The basic scheme I've seen is a 128-bit structured value that has no probabilistic component. These identifiers can be encrypted with AES-128 when exported to the public, guaranteeing uniqueness while leaking no internal state. The benefit of this scheme is that it is usually drop-in compatible with standard UUID even though it is technically not a UUID and the internal structure can carry useful metadata about the identifier if you can decrypt it.
Federated generation across untrusted nodes requires a more complex scheme, particularly if the universe of identifiers is extremely large. These intrinsically have a collision risk regardless of how the identifiers are generated.
All of the standardized UUID really weren't designed with the requirements of scalable high-reliability systems in mind. They were optimized for convenience and expedience which is a perfectly reasonable objective. Most people don't need an identifier system engineered for extreme reliability, even though there is relatively little cost to having one.

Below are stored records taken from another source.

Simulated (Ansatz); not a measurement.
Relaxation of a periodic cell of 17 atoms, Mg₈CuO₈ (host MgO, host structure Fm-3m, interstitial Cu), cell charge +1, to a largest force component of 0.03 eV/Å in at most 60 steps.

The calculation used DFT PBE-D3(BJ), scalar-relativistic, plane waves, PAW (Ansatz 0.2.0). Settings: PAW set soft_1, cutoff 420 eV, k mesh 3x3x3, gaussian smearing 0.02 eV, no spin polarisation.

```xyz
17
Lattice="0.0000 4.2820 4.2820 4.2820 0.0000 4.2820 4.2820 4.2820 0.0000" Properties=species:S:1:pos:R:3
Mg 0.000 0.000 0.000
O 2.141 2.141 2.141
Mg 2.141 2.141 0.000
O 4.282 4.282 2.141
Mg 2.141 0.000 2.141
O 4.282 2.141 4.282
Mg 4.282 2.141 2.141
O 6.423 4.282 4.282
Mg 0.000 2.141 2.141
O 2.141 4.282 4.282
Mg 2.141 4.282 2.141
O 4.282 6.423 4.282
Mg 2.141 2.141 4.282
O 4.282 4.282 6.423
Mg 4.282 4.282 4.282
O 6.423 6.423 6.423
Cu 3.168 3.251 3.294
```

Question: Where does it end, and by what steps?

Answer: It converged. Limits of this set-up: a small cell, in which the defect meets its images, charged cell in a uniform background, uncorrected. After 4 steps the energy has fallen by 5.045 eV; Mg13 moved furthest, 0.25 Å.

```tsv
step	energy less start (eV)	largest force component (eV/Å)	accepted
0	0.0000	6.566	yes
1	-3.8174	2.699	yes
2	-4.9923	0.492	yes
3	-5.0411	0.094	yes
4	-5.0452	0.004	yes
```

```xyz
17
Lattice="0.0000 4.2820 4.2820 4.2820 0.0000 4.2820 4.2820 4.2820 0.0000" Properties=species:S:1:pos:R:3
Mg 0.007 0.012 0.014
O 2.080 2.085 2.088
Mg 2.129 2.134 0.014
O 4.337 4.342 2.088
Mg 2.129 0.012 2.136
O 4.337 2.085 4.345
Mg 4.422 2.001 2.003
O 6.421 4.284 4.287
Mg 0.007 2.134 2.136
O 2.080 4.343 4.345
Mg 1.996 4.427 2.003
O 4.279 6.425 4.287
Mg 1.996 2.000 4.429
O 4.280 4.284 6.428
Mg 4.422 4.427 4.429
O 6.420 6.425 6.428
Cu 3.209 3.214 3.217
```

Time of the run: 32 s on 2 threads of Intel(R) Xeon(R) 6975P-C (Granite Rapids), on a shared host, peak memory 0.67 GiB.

How does a high-reliability system have a broken /dev/random? You're better off fixing it rather than trying to fix every downstream component that uses it. You can put your AES-128 counter there if you can count reliably.
> leak state (e.g. UUIDv7)
But according to PostgreSQL, UUIDv7 provides better performance in the database, so is this essentially a trade off between security and speed?
Yes, because UUIDv7 gives up some random bits in order to include the timestamp, which is done in a way that makes UUIDv7s quick to sort by timestamp.
4 replies →
The latest UUID (7?) Uses half random gen, half timestamp. This not only makes it sortable by creation, but would also make a collision like this impossible.
It's still possible in most implementations of UUIDv7.
UUIDv7 assigns the first 48 bits for the timestamp in milliseconds. You can generate a lot of UUID's in a millisecond though!
Then you have another 12 bits that you can use as you wish; "rand_a". The spec has a few methods they suggest on how to use these bits including 12 bits of random data, using it for sub-millisecond timestamps, or creating a monotonic counter, but each have their downsides:
- Purely random data means you can still run into collisions and anything within the same millisecond is unordered
- Sub millisecond you can run into collisions; there's nothing stopping you from generating two UUID's with the same 62 bits of rand_b data in the same sub-millisecond timestamp.
- Monotonic counters can overflow before the next tick, then what? Rollover? Once you roll over it's no longer monotonic and you can generate the same random data within the same monotonic cycle. Also; it's only monotonic to the system that's generating the UUID. If you have a distributed system and they each have their own monotonic cycles then you'll be generating UUID's with the same timestamp + monotonic counter, and again, are relying on not generating the same random data.
You can steal some of the 62 bits in rand_b if you want as well; you can use rand_a for sub-millisecond accuracy, and then use a few bits of rand_b for a monotonic counter. There's still a chance of collision here, but it's exceedingly low at the expense of less truly random data at the end.
If you want truly collision free, you'd also need to assign a couple of bits to identify the subsystem generating the UUID so that the monotonic counter is unique to that subsystem. You lose the ordering part of the monotonic counter this way though, but I guess you could argue that in nearly 100% of cases the accuracy of sub-millisecond order in a distributed system is a lie anyways.
I think by the time you're building a system that needs to generate (and persist!) billions of identifiers per millisecond, you're solidly past the point where all your design decisions need to be vetted for whether they make sense on your extremely exotic setup.
1 reply →
We have a dedicated snowflake id generator service that returns batch ids. It's also distributed, each service adds its own instance number to the id. When it overflows it just blocks for the next ms. For our traffic, it's never a bottleneck.
1 reply →
Considering the context I think it's worth pointing out that it's technically not impossible - it's just even less likely.
Everything in crypto is always a probability - never a certainty
True, but it makes the specific collision the post observed completely impossible.
7 replies →
The spec doesn't require the use of actually random numbers though.
UUIDv7 is arguably better, because it is entropy plus time.
It is what I usually use for its sorting, but some people don't want to leak time info.
Entropy is not a requirement in the UUID spec.
Sequences, generally.
That depends on your definition of high-availability. If high availability includes distributed writers, (global) sequences are not the best solution because generating unique sequence values requires synchronisation between all writers. In those cases, you might need to explicitly partition the ID space so that individual writers are guaranteed not to get in each others' hair.
That is merely a sequence generation strategy.